Let $f:[a,b] \rightarrow \mathbb{R}$ be called a step function if there is a partition $P=\{a=t_0,t_1,…,t_n=b\}$ when $f$ restricted to $(t_{i-1},t_i)$ is equal to a constant $c_i$ for any $1\leq i \leq n$.

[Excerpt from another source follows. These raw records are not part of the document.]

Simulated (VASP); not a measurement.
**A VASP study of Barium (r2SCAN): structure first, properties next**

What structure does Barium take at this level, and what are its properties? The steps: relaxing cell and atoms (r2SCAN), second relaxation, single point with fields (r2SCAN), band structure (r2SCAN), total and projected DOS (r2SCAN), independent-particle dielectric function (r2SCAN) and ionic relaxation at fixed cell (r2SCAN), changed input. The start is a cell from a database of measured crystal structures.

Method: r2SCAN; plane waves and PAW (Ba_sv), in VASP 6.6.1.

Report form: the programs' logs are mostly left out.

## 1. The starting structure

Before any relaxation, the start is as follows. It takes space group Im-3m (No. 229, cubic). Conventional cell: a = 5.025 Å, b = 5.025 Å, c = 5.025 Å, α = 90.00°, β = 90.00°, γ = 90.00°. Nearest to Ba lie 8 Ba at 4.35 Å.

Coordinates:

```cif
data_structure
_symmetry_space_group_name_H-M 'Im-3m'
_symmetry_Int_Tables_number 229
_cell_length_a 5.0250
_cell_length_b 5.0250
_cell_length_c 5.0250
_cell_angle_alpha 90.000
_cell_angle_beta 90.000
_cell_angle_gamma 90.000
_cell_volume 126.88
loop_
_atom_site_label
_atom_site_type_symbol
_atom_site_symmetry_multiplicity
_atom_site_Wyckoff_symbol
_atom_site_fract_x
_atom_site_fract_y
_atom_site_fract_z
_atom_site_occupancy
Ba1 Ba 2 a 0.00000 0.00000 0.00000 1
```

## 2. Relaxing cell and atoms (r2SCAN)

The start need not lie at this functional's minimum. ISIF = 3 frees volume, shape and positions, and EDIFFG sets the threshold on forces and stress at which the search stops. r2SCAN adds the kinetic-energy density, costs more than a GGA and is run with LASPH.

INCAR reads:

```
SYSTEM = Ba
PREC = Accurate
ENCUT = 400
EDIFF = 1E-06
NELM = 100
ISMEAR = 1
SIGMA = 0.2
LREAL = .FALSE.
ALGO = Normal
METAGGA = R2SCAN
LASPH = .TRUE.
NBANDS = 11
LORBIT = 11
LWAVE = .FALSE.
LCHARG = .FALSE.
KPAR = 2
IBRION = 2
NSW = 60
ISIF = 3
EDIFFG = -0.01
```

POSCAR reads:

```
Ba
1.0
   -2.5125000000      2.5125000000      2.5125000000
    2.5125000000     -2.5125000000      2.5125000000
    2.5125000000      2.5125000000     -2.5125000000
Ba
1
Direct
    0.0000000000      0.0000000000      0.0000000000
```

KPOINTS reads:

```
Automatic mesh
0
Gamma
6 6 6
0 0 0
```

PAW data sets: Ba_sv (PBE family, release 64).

Prove that if $f$ is a step function then
$(i) \overline{\int_a^b} f(x) \, dx = \sum_{i=1}^n c_i(t_i-t_{i-1})$
$(ii) \underline{\int_a^b} f(x) \, dx = \sum_{i=1}^n c_i(t_i-t_{i-1})$
$(iii) f$ is riemann integrable and $\int_a^b f(x) \, dx = \sum_{i=1}^n c_i(t_i-t_{i-1})$
$(i)$ and $(ii) \implies (iii)$, so I only need to prove $(i)$ and $(ii)$
I know that if I prove that for any $1\leq i \leq n$, $\overline{\int_a^b}\left.f\right|_{[t_{i-1},t_i]}\, dx = c_i(t_i-t_{i-1})$ then $\overline{\int_a^b} f(x) \, dx = \sum_{i=1}^n c_i(t_i-t_{i-1})$. And it is the same for the lower integral.
So how can i prove that $1\leq i \leq n$, $\underline{\int_a^b}\left.f\right|_{[t_{i-1},t_i]}\, dx = c_i(t_i-t_{i-1})$ and $1\leq i \leq n$, $\overline{\int_a^b}\left.f\right|_{[t_{i-1},t_i]}\, dx = c_i(t_i-t_{i-1})$?
Best Answer
$\textbf{Hint:}$ For partition $\mathbb{P}_i=\{I_1,I_2,\cdots,I_n\}$ of $[t_{i-1},t_i]$ $$\displaystyle\underline{\int_a^b}\left.f\right|_{[t_{i-1},t_i]}\, dx =\displaystyle\underline{\int_{t_i-1}^{t_i}}f dx=\sup_{\mathbb{P}_i}\left\{\sum_{i=0}^nm_i\Delta x_i\right\}=\cdots$$
$\displaystyle m_i=\inf_{I_k\::\:I_k\in\mathbb{P}_i} f(x)$ and $\Delta x_k=|x_k-x_{k-1}|$ where $(x_k,x_{k-1})= I_k\in\mathbb{P}_i$